Planes avoid mid-air collision

The Boeing 737 was heading for Heathrow Airport

By Transport Correspondent Simon Montague:

A passenger plane heading for Heathrow reportedly came within about 100ft of a business jet in mid-air but managed to avoid a disastrous collision.

The planes may have been involved in the closest British near-miss, although no-one will know for certain until an investigation is carried out.

[ image: An air traffic controller has been suspended]
An air traffic controller has been suspended
The Boeing 737 and a Gulfstream IV were flying at 12,000ft over Chigwell, Essex at 1930GMT on Friday.

If reports of the incident prove correct, the two aircraft came very close to a mid-air collision, 12,000 feet in the air.

Aircraft merged

The Boeing 737 passenger jet was circling in the "holding stack" over Chigwell, waiting for clearance to land at Heathrow, when it was involved in the incident with a Gulfstream business jet bound for Farnborough in Hampshire.

According to reports, the radar images of the two aircraft were seen to merge on screen displays at the London air traffic control centre at West Drayton near Heathrow.

One report suggests a controller ordered the two aircraft to take avoiding action.

Another source told the BBC that a collision was only avoided after an alert from a Traffic Collision Warning and Avoidance System, known as TCAS, which was fitted on the business jet.

TCAS is increasingly installed on modern passenger aircraft, although it will not become mandatory for planes flying in UK airspace until next year.

Independent investigation

The independent investigators from the UK Airprox Board will seek reports from both pilots and all the controllers involved in the incident.

They will study tapes of radio conversations between the pilots and air traffic controllers and will examine radar recordings and read outs from separation monitoring equipment, to determine exactly how far apart the two aircraft were.

The investigators will also assess how serious the incident was and make any recommendations for safety improvements. Their report is expected to take six to nine months to complete.
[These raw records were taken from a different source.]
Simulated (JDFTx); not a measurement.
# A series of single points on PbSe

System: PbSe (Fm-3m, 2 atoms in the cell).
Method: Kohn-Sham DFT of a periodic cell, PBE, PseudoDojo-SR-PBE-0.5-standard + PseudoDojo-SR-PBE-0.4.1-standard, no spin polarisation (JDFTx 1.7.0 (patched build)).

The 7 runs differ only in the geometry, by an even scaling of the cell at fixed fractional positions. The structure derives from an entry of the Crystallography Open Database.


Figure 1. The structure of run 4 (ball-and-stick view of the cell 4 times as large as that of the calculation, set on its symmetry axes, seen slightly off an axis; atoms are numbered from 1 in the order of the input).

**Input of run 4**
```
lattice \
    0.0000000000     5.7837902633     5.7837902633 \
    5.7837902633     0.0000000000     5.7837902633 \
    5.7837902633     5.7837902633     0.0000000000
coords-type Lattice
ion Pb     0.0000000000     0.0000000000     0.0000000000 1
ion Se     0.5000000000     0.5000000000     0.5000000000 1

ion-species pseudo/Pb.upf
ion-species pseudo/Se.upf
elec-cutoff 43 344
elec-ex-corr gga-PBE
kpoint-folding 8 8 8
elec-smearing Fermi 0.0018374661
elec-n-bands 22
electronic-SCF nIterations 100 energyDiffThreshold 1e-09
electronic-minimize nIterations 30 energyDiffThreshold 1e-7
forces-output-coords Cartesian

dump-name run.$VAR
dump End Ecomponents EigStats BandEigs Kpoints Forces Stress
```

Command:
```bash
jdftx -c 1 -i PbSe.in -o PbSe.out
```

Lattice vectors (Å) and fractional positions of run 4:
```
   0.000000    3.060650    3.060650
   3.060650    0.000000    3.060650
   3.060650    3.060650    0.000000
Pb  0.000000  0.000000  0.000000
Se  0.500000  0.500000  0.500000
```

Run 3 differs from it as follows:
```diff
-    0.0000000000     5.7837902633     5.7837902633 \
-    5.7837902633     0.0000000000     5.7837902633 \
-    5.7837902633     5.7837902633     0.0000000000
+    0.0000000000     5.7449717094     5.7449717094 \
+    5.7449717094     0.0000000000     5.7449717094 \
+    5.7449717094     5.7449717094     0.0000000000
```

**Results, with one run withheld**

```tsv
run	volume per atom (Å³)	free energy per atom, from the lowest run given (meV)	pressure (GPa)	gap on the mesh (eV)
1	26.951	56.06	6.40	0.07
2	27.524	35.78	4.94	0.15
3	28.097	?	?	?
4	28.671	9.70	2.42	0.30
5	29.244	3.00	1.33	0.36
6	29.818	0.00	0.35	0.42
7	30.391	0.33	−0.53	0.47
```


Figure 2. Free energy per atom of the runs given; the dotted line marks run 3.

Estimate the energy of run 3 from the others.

The Civil Aviation Authority (CAA) confirmed that the controller involved has been taken off duty and asked to submit a written report.

Airmisses every year

It said this was normal procedure after an airmiss incident. The CAA added that about 40 possible airmisses were reported every year in Britain, and most were later found to have posed no risk to passengers.

The latest airmiss comes only days after an internal CAA document was leaked to the BBC, warning of growing pressures on controllers in the terminal control operations room at West Drayton.

It was this same part of the air traffic control centre that was involved in last Friday's incident. The CAA, which has an extremely good safety record, insisted that safety was not being put at risk.

The Commons Transport Committee recently announced a new inquiry into aviation safety, including safety critical issues such as training and aircraft congestion.